Photo: Robert Couse-Baker

Alexander Chee has a delightful essay in the Morning News about the way we view our personal libraries and what happens to our books when we attempt to combine our bookshelves with our partners:

One of the funniest and most interesting questions you can ask a group of couples at a party is whether or not they have combined their bookshelves.

I discovered this once I began asking it, looking for advice from others who might have done this. Most often, thus far, in my highly selective, completely unscientific research, the answer is no. Reasons get thrown around, and one is common. “I told her,” a friend said, who had just completed this process, “‘That stack of doubles by the entrance, that you will not get rid of, that is your doubt about our long-term future.’” He laughed as he said this.

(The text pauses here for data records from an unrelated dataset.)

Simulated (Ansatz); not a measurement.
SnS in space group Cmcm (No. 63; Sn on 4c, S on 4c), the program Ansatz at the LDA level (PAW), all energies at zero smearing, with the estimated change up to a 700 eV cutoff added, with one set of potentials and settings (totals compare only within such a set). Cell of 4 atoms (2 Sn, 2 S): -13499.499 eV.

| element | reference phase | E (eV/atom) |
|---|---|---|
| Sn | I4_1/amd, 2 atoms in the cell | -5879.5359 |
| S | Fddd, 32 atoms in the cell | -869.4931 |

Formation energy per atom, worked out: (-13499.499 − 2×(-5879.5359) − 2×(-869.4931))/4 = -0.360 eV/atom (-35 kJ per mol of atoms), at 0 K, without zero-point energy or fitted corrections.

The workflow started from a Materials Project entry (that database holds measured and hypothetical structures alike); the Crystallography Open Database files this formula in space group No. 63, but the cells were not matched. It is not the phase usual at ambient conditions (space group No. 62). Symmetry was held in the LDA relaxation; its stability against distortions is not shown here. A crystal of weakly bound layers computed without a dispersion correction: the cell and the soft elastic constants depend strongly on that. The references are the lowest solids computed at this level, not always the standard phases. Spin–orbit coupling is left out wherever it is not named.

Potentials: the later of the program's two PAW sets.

Doubles, inside this world of library marriages, is the seemingly easy problem of when each member of the couple has one copy of the same book. But as I laughed at my friend’s remark, I remembered, uneasily, that I own doubles, sometimes triples, of some books, without even including Dustin’s books.

There was a period of two years in the ‘90s when I moved pretty constantly between sublets here in New York. I put my books in storage so I wouldn’t have to move them every few months. When I missed them, I would go to my storage space and visit them. It felt a little like they were in jail, though it was me who’d done something wrong—I hadn’t found them a permanent home. Soon I found myself in used bookstores, buying what I called “reading copies” of favorites.